Wednesday, February 19, 2014

What Causes Inflation?

When the Bank of Canada talks about inflation, what they really mean is price inflation. That is, the general rise in prices of goods and services. Indeed, justification for the central bank is in its perceived ability “to contribute to solid economic performance and rising living standards for Canadians by keeping inflation low, stable, and predictable.” This implies that inflation is a naturally occurring aspect of a market economy. Whether you define inflation as rising prices or adding to the money supply, this phenomenon is not intrinsic to market forces. It is a result of the mixed-market economy, where government bureaucrats and select businessmen decide how they’d like to interfere with the voluntary actions of individuals.




So what causes inflation? It’s not the free market. The price of a good in money is just the exchange ratio between the money and the good in question. When the quantity of the good increases, it price falls. If new immigrants arrive in the country to work, wage rates go down. But Bank of Canada economists would say that because of the increase in labour, wages will rise too quickly, making it difficult for employers to maintain optimal performance. I’m not sure if the Bank follows its error this far, but it does ignore the fact that if you’re at a farmers market haggling with a seller over the price of apricots, and then another seller enters with a fresh box of apricots, your bargaining power has increased. The larger the output, the lower the price will be. Of course one cannot divide total output by total quantity of money and come up with a “price level.” Supply and demand matter. Regardless, the reasoning holds and the free market does not create inflation intrinsically.

So what causes price inflation? Not corporations. They can influence the price of goods and services, but they can’t raise prices in general. If Wal-Mart succeeds at shutting down every small business across North America, then decides to raise their prices to exorbitant levels, all this means is that Canadians will have less to spend on other goods (and that Wal-Mart must have some good lobbyists). But prices in general will not rise. Unless of course, Wal-Mart’s market share encompasses the entire market order, at which point the price system will be subverted into some kind of “Wal-Mart Communist Planning Board”…
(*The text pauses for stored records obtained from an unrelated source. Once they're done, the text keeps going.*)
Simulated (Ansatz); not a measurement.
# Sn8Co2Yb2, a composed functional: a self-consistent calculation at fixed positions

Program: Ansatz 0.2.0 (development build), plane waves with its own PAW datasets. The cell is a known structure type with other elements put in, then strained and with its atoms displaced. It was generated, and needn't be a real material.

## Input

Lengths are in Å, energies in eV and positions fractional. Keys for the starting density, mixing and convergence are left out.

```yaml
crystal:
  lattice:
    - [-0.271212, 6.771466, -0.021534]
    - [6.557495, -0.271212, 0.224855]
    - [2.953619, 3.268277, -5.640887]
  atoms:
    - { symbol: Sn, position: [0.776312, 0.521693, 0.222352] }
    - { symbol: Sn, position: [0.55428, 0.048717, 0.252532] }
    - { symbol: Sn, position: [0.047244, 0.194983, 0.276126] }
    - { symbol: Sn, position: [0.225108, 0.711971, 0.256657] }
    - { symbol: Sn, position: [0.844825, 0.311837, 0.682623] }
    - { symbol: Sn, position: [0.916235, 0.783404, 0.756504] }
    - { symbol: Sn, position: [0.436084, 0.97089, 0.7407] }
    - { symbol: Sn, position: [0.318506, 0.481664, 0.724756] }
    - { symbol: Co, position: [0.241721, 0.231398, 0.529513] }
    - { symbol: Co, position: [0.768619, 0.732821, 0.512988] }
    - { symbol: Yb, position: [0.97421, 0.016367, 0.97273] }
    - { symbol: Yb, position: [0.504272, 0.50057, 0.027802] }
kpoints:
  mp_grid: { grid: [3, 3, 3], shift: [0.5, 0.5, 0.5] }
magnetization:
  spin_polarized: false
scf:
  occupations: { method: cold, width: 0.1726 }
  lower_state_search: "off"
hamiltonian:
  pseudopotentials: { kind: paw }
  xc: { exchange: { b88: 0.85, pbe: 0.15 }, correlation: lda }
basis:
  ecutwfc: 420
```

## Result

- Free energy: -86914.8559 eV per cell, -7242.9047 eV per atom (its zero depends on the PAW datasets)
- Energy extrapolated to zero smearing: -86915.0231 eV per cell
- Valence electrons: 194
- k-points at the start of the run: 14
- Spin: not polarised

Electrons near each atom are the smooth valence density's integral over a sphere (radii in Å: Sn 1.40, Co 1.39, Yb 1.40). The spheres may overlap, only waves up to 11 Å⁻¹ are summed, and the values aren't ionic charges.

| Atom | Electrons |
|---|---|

But what about the Bank of Canada? It engages in something called “open market operations,” where it buys Canadian bonds from the Big Five Banks and then credits their accounts with BoC money. Now where did the central bank get its money? It based on gold? Nope. Does the Bank of Canada get debited when the Big Five accounts are credited? Nope. The BoC simply adds numbers to the balance sheet of whatever bank it is crediting. This is how they control interest rates. To add insult to injury, the Big Five Banks engage in fractional reserve banking with these new reserves, pyramiding it into an even larger stockpile of money.

Other things being equal, when you increase the money supply, its price in terms of other goods will fall. So when the price of money falls, the prices for goods and services increase. In other words, money loses its purchasing power. It is worth less than it was before. Let’s look again at the Bank of Canada’s intended goal: “to contribute to solid economic performance and rising living standards for Canadians by keeping inflation low, stable, and predictable.” They create inflation! If the market economy were allowed to prosper with a market-based money (like gold, silver, cowries or bitcoin) and a free banking system (no more Chartered cronyism) there would be no inflation! Just the criminal act of counterfeiting money.